I began today writing about sound bites and the terrible decline of voter knowledge.
And then I was called in to work, where I had the privilege of telling over 40 people that the government rebates they wanted to redeem had expired on December 31st.
This government rebate program was actually a very good way to test my hypothesis (I live in Canada), which was based on how environmentally friendly newly purchased appliances were.
Essentially, the rebate ensured that, if you decided to buy a very efficient appliance, you would get a $75 rebate; if you bought a cheap, inefficient model, you wouldn’t get a rebate at all. There are several other levels of rebate in between, but overall, the idea is pretty simple. While the rebate program ended on December 31st, this short story is a just a microcosm of a much larger problem, shown in both the (outrageously overlooked) Solyndra scandal and the (ongoing, currently being overlooked) LightSquared scandal: the government doesn’t belong in the free market.
Let’s examine the top three flaws in the philosophy of government intervention in the marketplace.
#1: It’s the government’s job to decide what products should succeed.
Let’s start with establishing this basic premise. Government has many duties that its citizens expect it to fulfill. However, none of them involve choosing which companies are allowed to succeed. When the government seizes this power, it must be reclaimed by the people.

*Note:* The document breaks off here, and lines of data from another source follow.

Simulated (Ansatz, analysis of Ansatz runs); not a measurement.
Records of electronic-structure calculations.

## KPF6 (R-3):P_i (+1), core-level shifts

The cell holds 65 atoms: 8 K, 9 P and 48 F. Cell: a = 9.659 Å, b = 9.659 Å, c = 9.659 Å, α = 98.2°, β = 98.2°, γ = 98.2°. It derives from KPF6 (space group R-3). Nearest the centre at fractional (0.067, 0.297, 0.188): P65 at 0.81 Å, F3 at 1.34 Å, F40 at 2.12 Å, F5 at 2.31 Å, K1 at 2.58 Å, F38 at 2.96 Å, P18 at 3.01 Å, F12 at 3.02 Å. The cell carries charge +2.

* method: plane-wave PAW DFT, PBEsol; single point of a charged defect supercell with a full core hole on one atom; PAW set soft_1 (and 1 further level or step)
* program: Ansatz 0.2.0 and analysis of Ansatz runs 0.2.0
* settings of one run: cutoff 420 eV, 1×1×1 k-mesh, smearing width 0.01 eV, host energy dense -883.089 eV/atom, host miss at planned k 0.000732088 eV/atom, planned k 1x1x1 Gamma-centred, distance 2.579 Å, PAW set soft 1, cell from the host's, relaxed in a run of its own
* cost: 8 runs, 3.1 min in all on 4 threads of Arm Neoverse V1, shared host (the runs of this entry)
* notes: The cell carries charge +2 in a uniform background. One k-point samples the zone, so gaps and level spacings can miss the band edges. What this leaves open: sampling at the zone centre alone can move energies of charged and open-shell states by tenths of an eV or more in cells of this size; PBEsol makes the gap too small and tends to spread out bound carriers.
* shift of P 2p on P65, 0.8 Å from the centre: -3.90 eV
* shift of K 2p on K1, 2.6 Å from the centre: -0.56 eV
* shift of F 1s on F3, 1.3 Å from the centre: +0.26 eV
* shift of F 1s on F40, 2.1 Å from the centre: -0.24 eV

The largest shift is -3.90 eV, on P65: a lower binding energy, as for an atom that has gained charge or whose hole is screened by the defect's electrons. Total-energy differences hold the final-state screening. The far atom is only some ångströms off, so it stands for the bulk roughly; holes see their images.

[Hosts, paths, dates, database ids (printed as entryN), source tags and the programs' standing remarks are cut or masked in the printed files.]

Our money is spent by our governments, often by faceless bureaucrats with no accountability. Some of these bureaucrats get to decide where large swathes of tax dollars get distributed. Oddly, many large donors have their companies given these massive grants and loans from the government. Weird. It’s almost like they’re…rigging the game in their favor (I’m sure you can find example of this happening in every administration, honestly; but I’d also be willing to bet $10,000 that the Obama administration has substantially more than the average level of donor kickbacks).
#2: The market needs the government’s influx of funds to survive.
Outside of very, very limited cases (i.e. T.A.R.P. [which, by the way, was only necessary because of government intervention in the market.]), government intervention in the market is a disaster.
The free market works by constantly balancing supply and demand. The government sitting on one side of the scales simply causes the amazing malleability of the market, that flexibility that allows it to adapt to all situations, to grow flawed solutions to non-existent economic problems. Then, when the intervention is stopped, the critics of the market cry out, “It needs us! Without government stimulus, the market collapses!”, while ignoring the fact that if they had left it alone, the roaring market would never have stopped growing in the first place.
#3: The government can make better decisions than the people.
This is the main thrust of the argument. Government acts to subsidize products it likes that the market does not support. If the market supported it, there would be no reason to subsidize it. Again, this is a pretty simple idea.
But once we dig a little deeper, we begin to uncover the fundamental arrogance of government.
It takes our money in larger and larger chunks, while borrowing against our continued economic growth, holding future generations hostage. Bureaucrats grow the size of government nearly universally, and there is very little we can do to slow the distension.